Monday, April 13, 2009
I'm smack dab in the middle of a great book. Choosing to Cheat by Andy Stanley. This book is really making me look at the way I spend my time. You see, the book is based on the principle that all of us cheat. We have to. There are not enough hours in the day or enough energy drinks in the world to allow us to give all that our work needs, as well as all that our families need. So, we cheat. We cheat one out of that time and focus to complete the other. Most of us end up cheating our families to give more to our employers. I know I have.
Many times I've come home physically exhausted or mentally drained and give a sighing "not today" to my girls when they come and excitedly ask me to bounce them high on the trampoline, to do a puzzle with them, or their favorite - to have fight night where we wrestle and my girls rain down elbows, Thai kicks, and elbows to my sore body. My wife has also shared her heart in a spirit of love, not complaining, about wishing I could "turn off" my work when the day is done. She worries about my stressing over things left undone or sleepless nights spent improving job related strategies for a client.
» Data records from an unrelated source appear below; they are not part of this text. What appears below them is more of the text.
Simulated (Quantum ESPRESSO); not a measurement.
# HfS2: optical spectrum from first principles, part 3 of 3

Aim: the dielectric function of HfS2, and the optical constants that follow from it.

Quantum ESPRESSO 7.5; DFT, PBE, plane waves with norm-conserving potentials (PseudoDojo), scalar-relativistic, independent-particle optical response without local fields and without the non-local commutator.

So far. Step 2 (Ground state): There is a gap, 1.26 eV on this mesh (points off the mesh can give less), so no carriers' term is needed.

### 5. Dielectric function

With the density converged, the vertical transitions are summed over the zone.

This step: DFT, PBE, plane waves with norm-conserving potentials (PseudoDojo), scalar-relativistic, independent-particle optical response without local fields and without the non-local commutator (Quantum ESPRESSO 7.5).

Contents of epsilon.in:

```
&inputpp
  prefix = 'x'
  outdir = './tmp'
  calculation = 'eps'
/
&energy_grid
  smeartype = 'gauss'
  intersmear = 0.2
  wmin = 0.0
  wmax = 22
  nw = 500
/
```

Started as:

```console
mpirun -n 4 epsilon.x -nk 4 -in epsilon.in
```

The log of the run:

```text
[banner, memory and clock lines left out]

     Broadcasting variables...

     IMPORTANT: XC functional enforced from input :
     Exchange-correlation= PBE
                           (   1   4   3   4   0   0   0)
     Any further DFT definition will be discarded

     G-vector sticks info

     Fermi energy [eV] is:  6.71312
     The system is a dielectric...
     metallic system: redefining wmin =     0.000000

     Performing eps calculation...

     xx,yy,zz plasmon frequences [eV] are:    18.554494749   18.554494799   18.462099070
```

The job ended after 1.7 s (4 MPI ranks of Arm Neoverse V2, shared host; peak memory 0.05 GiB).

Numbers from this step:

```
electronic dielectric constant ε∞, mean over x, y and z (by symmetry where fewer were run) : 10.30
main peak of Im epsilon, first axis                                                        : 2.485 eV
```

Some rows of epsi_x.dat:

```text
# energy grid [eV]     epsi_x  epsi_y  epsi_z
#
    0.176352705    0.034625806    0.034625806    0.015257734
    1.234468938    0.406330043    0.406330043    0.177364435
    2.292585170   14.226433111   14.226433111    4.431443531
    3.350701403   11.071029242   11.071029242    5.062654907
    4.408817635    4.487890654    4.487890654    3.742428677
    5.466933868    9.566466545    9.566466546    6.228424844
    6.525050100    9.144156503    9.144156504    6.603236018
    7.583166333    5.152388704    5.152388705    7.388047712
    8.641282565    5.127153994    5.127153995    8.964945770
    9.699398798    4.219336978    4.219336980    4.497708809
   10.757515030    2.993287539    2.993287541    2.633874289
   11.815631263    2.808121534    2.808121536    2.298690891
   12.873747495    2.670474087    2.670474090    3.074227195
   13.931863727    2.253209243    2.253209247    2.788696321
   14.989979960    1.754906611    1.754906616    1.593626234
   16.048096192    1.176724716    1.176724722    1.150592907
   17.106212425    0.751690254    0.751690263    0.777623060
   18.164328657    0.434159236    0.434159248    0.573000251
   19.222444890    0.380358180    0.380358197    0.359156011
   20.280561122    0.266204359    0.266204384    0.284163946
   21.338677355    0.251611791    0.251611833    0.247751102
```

I think the first step changing this scenario is this. Think of your kids getting ready for school this morning. What things were done or said that got their day off on the right foot? Did you make memories with them this morning? Now, think of your spouse and the conversation you had before going your separate ways today. What things are they doing today? Do they know without a doubt that you value them more than the accolades or rewards you will receive from your work today?
Now for step two. If the first step struck you, it's time to make a decision today. Right now you need to decide if tomorrow will resemble this morning. Will your spouse feel that he/she is taking a back seat to the "attaboys" or promotion possibilities? If not, I need you to take the rest of today and notice the times your family is made to feel inferior. See the wind fall out of your daughter's sails when you tell her you don't have time to do a puzzle with her. Let it make you mad. Absolutely become furious and vow to do something about it.
Coming up this week, I'd like to share about someone I've found who is doing it right and some things for employers to remember and where they fall into this scenario.
What are the ways you've seen yourself cheating your family for your career? What have you done about it?